In the UK, we produce just 46 per cent of the food we eat, while the rest comes from abroad. John Sheard is worried that this is leading to higher prices at the supermarkets as we compete with developing countries for imports

As the season approaches for festive stuffing of often unwanted and un-needed food, it is perhaps time, not of food for thought, but of thought for food. For make no mistake, the way this nation feeds itself is facing unprecedented change.

I am not just talking about the ever increasing cost of food in the supermarkets – which, thankfully in Craven are facing growing competition – but the very availability of the stuff. For thanks to years of confusion over the role of British farming, we grow less than half of what we eat and the countries that supply us with the other half are being tempted away.

The reason for that is the huge growth of well-to-do consumers in the Far East who once lived on a diet heavy in rice, vegetables and fish now demand – and can afford – the fat of the land: ie meat, particularly beef and lamb, and dairy products like butter and cheese.

One of the sadder experiences in my epicurean life – I was for several years restaurant critic of a magazine group – took place in Singapore, which has the most diverse eating-out scene of anywhere I have ever been.

My wife and I were strolling down Orchard Road, the city state’s main drag, pondering whether to have top quality French cuisine at our hotel or a help-yourself Chinese in a hawkers’ bazaar, when we came across a huge queue of young, excited, chattering Chinese.

Curious, we were dumfounded when we reached the head of the queue to find... a McDonald’s burger bar.

It was the first to be opened in the land of chilli crab and ice cold Tiger beer and these youngsters couldn’t wait to gorge on fried, fatty beef and Coca Cola.

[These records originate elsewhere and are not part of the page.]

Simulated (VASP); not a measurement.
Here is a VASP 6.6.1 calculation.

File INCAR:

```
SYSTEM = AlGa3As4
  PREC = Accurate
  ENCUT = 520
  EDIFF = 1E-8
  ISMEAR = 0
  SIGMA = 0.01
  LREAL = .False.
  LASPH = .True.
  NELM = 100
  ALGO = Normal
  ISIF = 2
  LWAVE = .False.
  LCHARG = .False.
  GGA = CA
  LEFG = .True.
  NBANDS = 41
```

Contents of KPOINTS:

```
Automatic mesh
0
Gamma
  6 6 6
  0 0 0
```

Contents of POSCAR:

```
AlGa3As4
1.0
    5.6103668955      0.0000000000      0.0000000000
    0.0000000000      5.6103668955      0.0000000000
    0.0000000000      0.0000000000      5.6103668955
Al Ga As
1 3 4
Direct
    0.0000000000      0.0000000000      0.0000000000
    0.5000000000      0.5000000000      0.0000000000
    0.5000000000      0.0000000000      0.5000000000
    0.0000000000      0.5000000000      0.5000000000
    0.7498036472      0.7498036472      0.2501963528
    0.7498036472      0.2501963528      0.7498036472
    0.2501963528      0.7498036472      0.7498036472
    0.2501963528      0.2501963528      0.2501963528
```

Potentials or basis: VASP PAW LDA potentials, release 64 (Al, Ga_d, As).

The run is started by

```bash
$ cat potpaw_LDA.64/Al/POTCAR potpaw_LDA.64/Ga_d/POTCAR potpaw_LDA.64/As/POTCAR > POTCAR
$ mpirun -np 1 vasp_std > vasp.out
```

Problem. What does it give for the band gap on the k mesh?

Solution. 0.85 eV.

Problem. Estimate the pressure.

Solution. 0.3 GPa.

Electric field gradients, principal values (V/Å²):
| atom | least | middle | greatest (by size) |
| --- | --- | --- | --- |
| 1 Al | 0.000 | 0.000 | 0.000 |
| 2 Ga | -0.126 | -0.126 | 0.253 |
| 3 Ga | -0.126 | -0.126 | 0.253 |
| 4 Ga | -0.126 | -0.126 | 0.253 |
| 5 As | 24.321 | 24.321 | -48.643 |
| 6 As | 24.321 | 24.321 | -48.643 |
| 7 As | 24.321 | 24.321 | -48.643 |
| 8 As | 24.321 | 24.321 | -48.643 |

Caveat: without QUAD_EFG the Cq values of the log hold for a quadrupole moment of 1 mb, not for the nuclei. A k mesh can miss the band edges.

That was some ten years ago and, no doubt, Singapore is awash with burger bars as is Moscow and – may the Good Lord Help us – Paris, which even has one on the Champs Elysees. The French, however, can produce their own beef but Singapore and the millions in China cannot.

So where is all this meat coming from? Much of it is from Australia and, where lamb is concerned, New Zealand, who since the building of the first refrigerated merchant ships have been feeding what they used to call the Mother Country for a century or more.

China, India and even up-and-coming Indonesia, not to mention Japan and South Korea, are all adopting Western diets.

For the Aussies and the Kiwis, these are much closer, bringing down shipping costs and offering a future of almost incalculable market growth. And what happens if the farmers in both North and South America start looking across the Pacific rather than the Atlantic?

So where does this leave us Brits, whose once proud pound has taken a hammering since the banks nearly went bust five years ago, pushing up the cost of imports even higher? And why is it that we only produce, according to the last figures I read, just 46 per cent of the food we eat?

Much of this is down to Government indifference in the past 20 years or so.

Tony Blair, it was reported, asked why we should pay our farmers a fortune when it was much cheaper to import our food.

He didn’t realise this would lead to one of his more embarrassing moments as Prime Minister, when he was famously slow-handclapped by the annual conference of the Womens’ Institute.

By the look on his face that day, he couldn’t understand what he had done wrong.

Since then, food security on these islands has been put even further at risk by the dash for alternative fuel sources which has caused huge tracts of North and South America to be turned over to cash crops that can be turned into so-called “green bio-fuel”.

This effect may be ameliorated now that fracking has reduced US energy costs by two thirds but will that ever happen here? And what effect on our native food supplies will covering thousands of acres of good agricultural land with solar panels in the mad, subsidy-driven rush for “green electricity.” Or building hundreds of thousands of houses in the green belt?

I ask these questions because very few other people – particularly those in power – don’t seem to be doing so.

It is as though putting food on the table is a matter of minor, peripheral policy compared to the crucial issues of gay marriage and high-speed railways.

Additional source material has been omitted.